9/09/2006

Expanding Your Concept of Service

Your definition of service shapes every interaction you have with your customers. If you hold the common idea that service is only giving customers what they want, you may well paint yourself into a corner every time a customer asks for something that is impossible for you to provide. If, on the other hand, you expand your definition of service to include fulfilling the multitude of less obvious customer needs, you will never encounter a time when you can't provide your customers with some level of service.

By addressing less obvious customer needs such as listening with empathy to customers when they have a problem or providing options and alternatives when you can't give customers exactly what they want, you widen the gap between you and your competitors.

Six basic needs

Every time customers do business with you, they are, without fully realizing it, scoring you on how well you are doing, not only at giving them what they want, but at fulfilling six basic customer needs.

Following is a list of these needs:

Friendliness: The most basic of all customer needs, friendliness is usually associated with being greeted politely and courteously.

Understanding and empathy: The most basic of all customer needs, and it's usually associated with being greeted politely and courteously.

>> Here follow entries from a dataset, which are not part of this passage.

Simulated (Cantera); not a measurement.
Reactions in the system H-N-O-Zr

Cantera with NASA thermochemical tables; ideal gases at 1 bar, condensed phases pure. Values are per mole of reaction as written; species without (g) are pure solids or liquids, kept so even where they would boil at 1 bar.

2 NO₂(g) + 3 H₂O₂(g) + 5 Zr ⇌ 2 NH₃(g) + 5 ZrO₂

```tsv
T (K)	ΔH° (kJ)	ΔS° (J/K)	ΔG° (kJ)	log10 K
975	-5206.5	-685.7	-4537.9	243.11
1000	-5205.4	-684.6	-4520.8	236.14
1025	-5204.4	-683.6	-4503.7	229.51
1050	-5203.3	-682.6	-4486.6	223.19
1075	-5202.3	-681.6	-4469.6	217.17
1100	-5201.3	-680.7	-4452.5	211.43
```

Fairness: The need to be treated fairly is high up on most customers' list of needs.

Control: Control represents the customers' need to feel as if they have an impact on the way things turn out.

Options and alternatives: Customers need to feel that other avenues are available to getting what they want accomplished.

Information: Customers need to be educated and informed about the products, policies, and procedures they encounter when dealing with your company.

A popular piece of customer service folklore states that if you give customers what they ask for (just say yes), then you end up with satisfied customers. This folklore is false. Customers do ask for what they want, but they usually don't ask for these six basic needs. When did you last go into a pizzeria and say, "I'd like one slice of pepperoni pizza, please," and then add, "Could you please be understanding, friendly, and fair?" Customers don't ask for these other needs, but they miss such gestures when they are not provided. To really provide top quality customer service, you need to move beyond the yes folklore to fulfill all your customers' needs.

Reconsider who your customers are
Who are your customers, really? Too often, the definition of customer is limited to someone who is outside of our company. Look up customer in your dictionary. The first definition of customer is a person who buys. The second definition is a person with whom one has dealings.

In fact, everyone who works in a company has customers regardless of whether they work with external, paying customers or internal co-workers. Customers fall into external and internal categories.

The external customer
These are the people you deal with, either face-to-face or over the phone, who buy products or services from you. They are customers in the traditional sense of the word. Without them there would be no sales, no business, no paycheck. If your definition of a customer stops here, you are only seeing half the picture.

The internal customer
The other half of the picture is the people who work inside your company and rely on you for the services, products, and information that they need to get their jobs done. They are not traditional customers, yet they need the same tender, loving care you give to your external customers.

By expanding your definition of a customer to include your co-workers, you are taking a vital step toward excellent service.

The internal customer chain works both ways. Sometimes you are the customer and other times you are the service provider. For example, a co-worker may come to you and ask for a printout of a report. In this case, you are the service provider because you are giving him what he needs. However, ten minutes later, you may turn around and go to that same co-worker and ask for help on a project; now you are the customer.

The customer chain
The relationship between internal customers and external customers is what forms the customer chain. If you have a back room kind of job where you rarely see the light of day, let alone a living, breathing customer, you can easily begin to feel that your work has little or no impact on external customers. But if you look at the bigger picture, you can see that everyone in a company plays some part in fulfilling the customers' needs. Barely an hour goes by during the day when you are not, in some form or another, providing something for somebody. Each interaction with an internal customer is an important link in a chain of events that always ends up at the external customers' feet.

About two years ago, The Wall Street Journal ran an article entitled, "Poorly treated employees treat the customer just as poorly." Boy, does that hit the nail on the head! A frightening percentage of managers do not realize that their staffs are their internal customers, and that the quality of service that a company provides to its customers is a direct reflection of how the staff of the company are treated by their managers. Make it a priority to view your staff as one of your most important customers and treat them accordingly. Doing so means focusing not on what your staff can do to make your job easier, but on what you can do to make their jobs easier.

Many companies seem to overlook another very important link in the service chain — their vendors. By using the techniques of customer service with your vendors, you will not only enhance your relationship with them but also receive better service.